Ecuador, Lebanon, Belize, Suriname and — naturally — Argentina have already defaulted, restructured or are in the process of restructuring their debts in 2020. For comparison, there were only three full sovereign defaults in the global financial crisis, Goldman Sachs analysts noted in a recent report.
Every debt crisis is like a snowflake, unique and complex. But of the ones we have seen so far in 2020, the Zambian debacle has the potential to become a template for how many of the rest — and there will be more — will shake out.

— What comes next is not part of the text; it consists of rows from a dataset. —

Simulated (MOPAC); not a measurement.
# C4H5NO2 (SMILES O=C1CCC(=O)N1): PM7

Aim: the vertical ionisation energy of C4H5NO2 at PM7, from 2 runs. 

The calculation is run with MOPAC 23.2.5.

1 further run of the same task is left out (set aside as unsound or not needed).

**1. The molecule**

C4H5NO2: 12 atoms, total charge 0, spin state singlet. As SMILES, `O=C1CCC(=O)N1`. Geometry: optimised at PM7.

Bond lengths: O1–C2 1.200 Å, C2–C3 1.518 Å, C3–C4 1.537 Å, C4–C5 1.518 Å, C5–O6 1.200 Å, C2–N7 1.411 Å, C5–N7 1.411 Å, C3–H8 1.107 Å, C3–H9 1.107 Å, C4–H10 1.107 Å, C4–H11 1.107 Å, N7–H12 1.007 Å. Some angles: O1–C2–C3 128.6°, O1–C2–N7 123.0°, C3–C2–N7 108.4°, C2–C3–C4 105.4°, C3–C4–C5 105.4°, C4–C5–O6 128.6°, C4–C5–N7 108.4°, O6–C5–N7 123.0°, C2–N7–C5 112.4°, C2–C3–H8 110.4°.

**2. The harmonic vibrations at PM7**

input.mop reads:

In addition to tapping the bond market, Zambia has borrowed more than $3bn from Chinese lenders, such as China ExIm Bank and China Development Bank, according to Standard & Poor’s. But the opacity of these debts and disagreements over how to treat them has made tackling the crisis fiendishly complicated.
Bondholders do not want take a haircut on their investments while Beijing-based lenders escape untouched. Chinese creditors do not want any debt relief they offer to rescue hedge funds in Mayfair or Connecticut. Meanwhile, the IMF cannot agree to a Zambian economic rescue programme without being comfortable that its debts are sustainable. The impasse led to a missed bond payment in late October, a grace period to make up the arrears expired last week, and the country now finds itself in financial limbo.
However, this is not a unique situation. China has lent liberally to many developing countries in recent years but has declined to join the Paris Club, the arena where countries restructure bilateral debts. In addition, many Chinese loans have been extended by state-owned financial institutions which makes it hard to judge whether they should be considered bilateral or commercial loans.
Zambia is also a test case for how amenably bondholders will behave in the inevitable sovereign debt workouts to come. In past crises, creditors were largely western banks, who could be gathered into a room and arm-twisted into an accord. Nowadays, they are mostly an atomised group of fund managers spread across the world, making negotiations much trickier.
For the most part — with some notable exceptions — bondholders have tended to take their hits and move on. The recent spate of restructurings proceeded relatively smoothly, albeit after a bit of sabre-rattling. But there are hints that bondholders are becoming a little less phlegmatic of late. The refusal of Zambia’s creditors to agree to a debt standstill could be a sign of things to come.
The IMF last month proposed some ideas on how to improve the sovereign debt restructuring process. Inspired by a series of unfortunate incidents since its last big review of the topic in 2014, many seem tailor-made to deal with Zambia-like situations. Collectively, the proposals constitute the most radical overhaul since the IMF’s failed attempt to establish a pseudo-bankruptcy court for countries two decades ago. This died, but it led to the birth of “collective action clauses” in bonds, legal provisions that make them easier to restructure.
In addition to extending the G20’s bilateral debt relief scheme, the IMF wants to strengthen CACs; make them standard in sovereign loans and the debts of government-controlled companies; and introduce clauses that automatically trigger payment standstills when natural catastrophes hammer a vulnerable economy.
Perhaps most importantly, it wants a more unified approach on dealing with state lenders that is “acceptable both to Paris Club members and others” (cough, China); ensure that they are treated equally with commercial creditors; and bring more sunlight into the process by getting creditors of all stripes to report legitimate debts — hopefully avoiding the issue of undisclosed loans that plagued Zambia’s neighbour Mozambique.
If a contracts-based, ad hoc approach proves insufficient to deal with the inevitable spate of sovereign debt crises, the IMF has also broached the nuclear option: legislation in the main financial centres of New York and London, and perhaps even a UN Security Council resolution, to shield debtors against aggrieved creditors.
With the imminent change of White House incumbent, radical proposals like these are now suddenly more feasible.